The Financial Crimes Enforcement Network (FinCEN) has published a notice of proposed rulemaking (NPRM) in the Federal Register that could fundamentally reshape how cryptocurrency mixing services operate within the United States. Published on October 23, 2023, the proposal marks the first time FinCEN has invoked Section 311 of the USA PATRIOT Act against an entire class of international transactions rather than targeting specific jurisdictions or institutions.

The Exploit Mechanics

Cryptocurrency mixing services, also known as tumblers, work by pooling funds from multiple users and redistributing them through a series of complex transactions designed to break the on-chain link between sender and receiver. The NPRM identifies several specific mechanisms that fall under its definition of CVC mixing: pooling or aggregating cryptocurrency from multiple persons, wallets, or addresses; using programmatic or algorithmic code to coordinate transaction structures; splitting cryptocurrency for transmittal through independent transactions; creating single-use wallets and routing funds through a series of separate transfers; exchanging between types of cryptocurrency or digital assets; and facilitating user-initiated delays in transactional activity.

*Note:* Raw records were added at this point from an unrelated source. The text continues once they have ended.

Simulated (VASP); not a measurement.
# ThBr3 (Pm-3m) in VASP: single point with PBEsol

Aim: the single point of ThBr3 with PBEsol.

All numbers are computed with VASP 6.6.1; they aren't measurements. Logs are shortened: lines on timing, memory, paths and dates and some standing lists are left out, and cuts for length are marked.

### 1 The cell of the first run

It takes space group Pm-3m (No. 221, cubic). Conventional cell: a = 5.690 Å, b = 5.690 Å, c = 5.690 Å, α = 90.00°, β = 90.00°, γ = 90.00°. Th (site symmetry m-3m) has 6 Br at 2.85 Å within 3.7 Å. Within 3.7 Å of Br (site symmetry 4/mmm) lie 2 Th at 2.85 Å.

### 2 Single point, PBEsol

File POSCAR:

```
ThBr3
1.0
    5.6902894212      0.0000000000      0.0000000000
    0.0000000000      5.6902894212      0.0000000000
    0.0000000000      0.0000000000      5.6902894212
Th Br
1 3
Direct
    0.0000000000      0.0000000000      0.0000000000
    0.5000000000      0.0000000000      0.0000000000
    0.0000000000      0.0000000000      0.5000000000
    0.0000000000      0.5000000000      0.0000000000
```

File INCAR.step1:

The timing of this regulatory action is particularly notable. FinCEN specifically cited concerns about the use of cryptocurrency mixing to facilitate money laundering connected to terrorism financing, including Hamas and its activities. The proposal follows increasing scrutiny of privacy-enhancing tools in the cryptocurrency space, with regulators arguing that mixers create opacity that enables illicit financial flows.

Affected Systems

The proposed rule would impose reporting and recordkeeping requirements on a broad range of domestic financial institutions, including banks, broker-dealers, money services businesses (MSBs), futures commission merchants, casinos, and certain other covered entities. Any transaction that a covered institution knows, suspects, or has reason to suspect involves CVC mixing within or involving a jurisdiction outside the United States would trigger these requirements.

For cryptocurrency exchanges and virtual asset service providers operating in the United States, compliance would demand significant upgrades to transaction monitoring systems. Platforms would need to develop capabilities to detect when customer funds have passed through mixing services, regardless of whether the mixing occurred on-chain or through custodial services. Bitcoin, trading at approximately $33,086 at the time of the announcement, and Ethereum at $1,765, represent the most commonly mixed cryptocurrencies, though the rule applies to all convertible virtual currencies.

The Mitigation Strategy

Covered financial institutions would be required to maintain detailed records of transactions involving CVC mixing and report suspicious activity to FinCEN. The proposed framework builds upon existing Bank Secrecy Act obligations but adds specific requirements tailored to the unique characteristics of cryptocurrency mixing. Institutions would need to verify the source and destination of funds, assess the purpose of mixing activities, and flag transactions that present heightened money laundering risks.

Industry participants have raised concerns about the practical challenges of compliance. Detecting mixing activity requires sophisticated blockchain analytics tools, and the broad definition of CVC mixing in the NPRM could capture legitimate privacy-preserving technologies. The proposal explicitly excludes indirect fiat transactions by covered institutions, such as a bank sending funds on behalf of a cryptocurrency exchanger that processed previously mixed assets.

Lessons Learned

This regulatory development underscores a fundamental tension in the cryptocurrency ecosystem between privacy and transparency. While mixing services serve legitimate privacy needs for users in repressive regimes or those seeking to protect their financial information, the same tools can be exploited to launder proceeds from ransomware attacks, scams, and other criminal activities. FinCEN received public comments on the proposal through January 22, 2024, and the final rule may incorporate feedback from exchanges, privacy advocates, and law enforcement agencies.

User Action Required

Cryptocurrency users and businesses should begin assessing their exposure to mixing-related transactions immediately. Exchange operators should evaluate their blockchain analytics capabilities and ensure compliance teams are prepared for the new requirements. Individual users who rely on privacy tools should understand that regulators are increasingly focused on identifying and reporting mixed transactions, which may affect the availability and usability of mixing services going forward.

Disclaimer: This article is for informational purposes only and does not constitute financial or legal advice. Always consult qualified professionals for regulatory compliance guidance.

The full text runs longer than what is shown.